Relationships
The Story of Your Relationships
Create a new story that gives meaning to your social relationships.
Posted December 19, 2022 Reviewed by Gary Drevitch
This is Part Two of a two-part series.
We have risen to the top of the food chain thanks to our highly evolved social cognition, and our ability to read others and to develop social groups larger and more elaborate than any other animal’s. Our social forte, however, has also become our social albatross: We overthink past the point at which ideation becomes rumination—all about our social relationships: The story.
This has been proven by research: When we set down a task or take a break and “relax,” our minds think about one thing more than any other: our social relationships; our story. In other words, our default cognitive mode, or what neurologists call our “default network,” is social.
To Truly See Another
How can you release yourself from the hold your story has over you? When you transcend the drama of your story, you will also begin to develop a love for humanity. Since no specific characters in your story have to influence you at the level to which you’ve become accustomed, you begin to also see other characters to whom you had previously paid little or no attention: The person who cleans your home or serves you a meal; the gas station attendant; the person you pass in the park whom you do not make eye contact with, causing her or him to feel wie Luft behandeln, which in German means “to be looked at as though air” and, as a clever recent study has found, to afterward feel more disconnected from others; the homeless person whom you walked by before because he was not “yours”—you always said “my brother” to your brother, but never “my homeless person” to the homeless person—all of these human beings suddenly seem more important to you in the broader purview you now have of your life.

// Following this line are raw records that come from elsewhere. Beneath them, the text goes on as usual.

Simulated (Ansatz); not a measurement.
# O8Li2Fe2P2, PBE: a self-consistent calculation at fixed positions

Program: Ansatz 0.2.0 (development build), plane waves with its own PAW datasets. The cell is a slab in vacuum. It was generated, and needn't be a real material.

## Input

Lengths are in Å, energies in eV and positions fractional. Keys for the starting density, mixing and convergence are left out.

If no one belongs to you, then perhaps everyone—including you—belongs to something greater than you. Something more magnificent than anything you have ever felt connected with. Something that makes you feel distinctly human and gives you the profound, ineffable feeling that you are reaching your potential.
Three Story Options
I invite you to make a life-transforming decision. There are three story options: First, to determine whether you will exist in the story you inherited. Second, to live in the story you create. Third, to transcend and live as free of these stories as possible.
The third option can enable you to live in a new reality in which your connection with other human beings in the present becomes more significant than the story you have elaborately narrated to yourself for a lifetime about “the ones that got away”—the previous social relationships that passed through the four natural processes of human social interaction: birth, growth, decay and death.
(The few compassionate, meaningful, sustainable relationships in your life—what I call “CMSRs—that have weathered the years and are still growing are your “social gold.” Truth be told, they keep you alive. Appreciate them rather than ruminating about those relationships that are no longer. Renew them if it’s what you desire and is possible—usually it isn’t—otherwise let them go and make room for the new.)
It is possible that it is first necessary to choose the second option—to create a new story—before you can arrive to the third option, in which you transcend the new story and become more interconnected with humanity.
The new story is like a stick that you tie to a small tree that enables you to process the past and greet the future with an open heart. Once you truly embrace this new collective space, you can throw away the stick and allow the tree—the third option in which you live beyond the encroaching tentacles of your stories—to grow.
Moving On
Once you truly enter this new approach to loving and feeling compassion for all others—each struggling to work through, and possibly transcend, their own story—you will realize that the major conflict in your life has never been, as you always believed, between good and bad. It has always been between the truth and the lies you have told yourself for a lifetime.
From one creator to another, I wish you well on your journey.